At Arnerich Massena, we are proud that we have always been ahead of the curve on this issue, acknowledging fiduciary status since our inception and offering independent, unbiased advice to retirement plans. Regardless of the outcome of the rule’s delay, we will continue to acknowledge our fiduciary status and work in the best interest of Arnerich Massena clients and clients’ retirement plan participants.
The Department of Labor’s (DOL) fiduciary rule has met with several delays since it was finalized in 2016. While some of its basic provisions went into effect on June 9, 2017, the remainder looks like it may be delayed once again. On August 9, the DOL gave notice that it submitted a proposed extension for review. The proposal requests an 18-month extension of the applicability dates for several aspects of the regulation, including the core portions of the best interest contract exemption and prohibited transaction exemption.
The original fiduciary rule was initially set to go into effect on April 10, 2017, but a Presidential Memorandum pushed the applicability date back, requesting an in-depth review of the regulation and its potential impacts. Phase one of the rule, which requires financial advisors who provide retirement advice to act in their clients’ best interest, took effect on June 9, 2017. The January 1, 2018 date of compliance for the rest of the rule is still in effect now; if the new proposal is accepted, it would delay the compliance date by 18 months to July 1, 2019.

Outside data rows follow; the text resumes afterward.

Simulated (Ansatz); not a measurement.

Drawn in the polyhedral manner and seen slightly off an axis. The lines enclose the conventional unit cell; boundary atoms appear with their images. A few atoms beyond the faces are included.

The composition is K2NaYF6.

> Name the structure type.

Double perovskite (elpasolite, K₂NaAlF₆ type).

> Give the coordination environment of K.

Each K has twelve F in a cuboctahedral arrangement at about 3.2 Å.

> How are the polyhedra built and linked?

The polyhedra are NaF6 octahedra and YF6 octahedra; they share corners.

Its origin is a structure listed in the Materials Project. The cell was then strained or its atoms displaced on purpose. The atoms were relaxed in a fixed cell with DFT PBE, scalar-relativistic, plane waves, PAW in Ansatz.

The proposed delay is a proposal only and does not have a legal effect, but the industry expectation is that the proposal will be approved and the applicability date delayed. The delay will allow additional time to scrutinize the second part of the regulation, which is more controversial.
While the DOL has not yet published its proposal, you can read the administrative action filed as part of a legal brief in a Minnesota lawsuit notifying the court that it had submitted a proposed extension here:
The Office of Management and Budget (OMB) received the proposal on Wednesday, August 9, and has listed it as “economically significant” on their website. Once the OBM completes their review, the proposal will be published in the Federal Register.